Concerning "Bingo", the song in the message that started this thread, did you just sing the same verse over and over? We did it as a "progressive" song, if that's the right word: the first time, we spelled out B-I-N-G-O, then the second time we didn't say the B (but left a space for it - I guess you could call it a quarter note rest, not that any of us would have known what that meant: ( ) - I - N - G - O), then ( ) - ( ) - N - G - O, until the 6th time it was

There was a farmer who had a dog
And Bingo was his name-o
( ) - ( ) - ( ) - ( ) - ( )
( ) - ( ) - ( ) - ( ) - ( )
( ) - ( ) - ( ) - ( ) - ( )
And Bingo was his name.

I never sang this at school, but on the bus on the way to day camp in the summer. If we really got into it, we'd do a few more verses, bringing the name back, one letter at a time.

I was astonished when Jerry wrote that he sang Barnacle Bill at school - the only version I've ever heard is the obscene one, and I couldn't imagine a teacher having a class sing that. I wasn't aware that the version I knew was a parody.

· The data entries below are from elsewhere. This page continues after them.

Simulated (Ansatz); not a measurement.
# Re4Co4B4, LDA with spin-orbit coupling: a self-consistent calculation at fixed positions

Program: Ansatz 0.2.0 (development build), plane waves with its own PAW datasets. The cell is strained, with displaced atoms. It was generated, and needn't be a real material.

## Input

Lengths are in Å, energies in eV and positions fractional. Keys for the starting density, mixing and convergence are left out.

I don't remember a lot of songs we sang "officially" at school. There was this one:

We gather together to ask the Lord's blessing
He chastens and hastens His will to make known
The wicked oppressing
Cease them from distressing
Sing praises to His name
He forgets not His own.

There was a second verse, now forgotten. The first verse was torture for the lispers, with all those esses. I was puzzled at the time as to why the author felt obliged to point out that the Lord didn't forget His own name, but eventually I got what he meant.

The only one I remember that they made us sing that I didn't like went like this:

If I had the wings of a turtle dove
Back to one-fifty-two I would fly [this was Public School 152]
And there I would play with those students
I would play til the day that I die.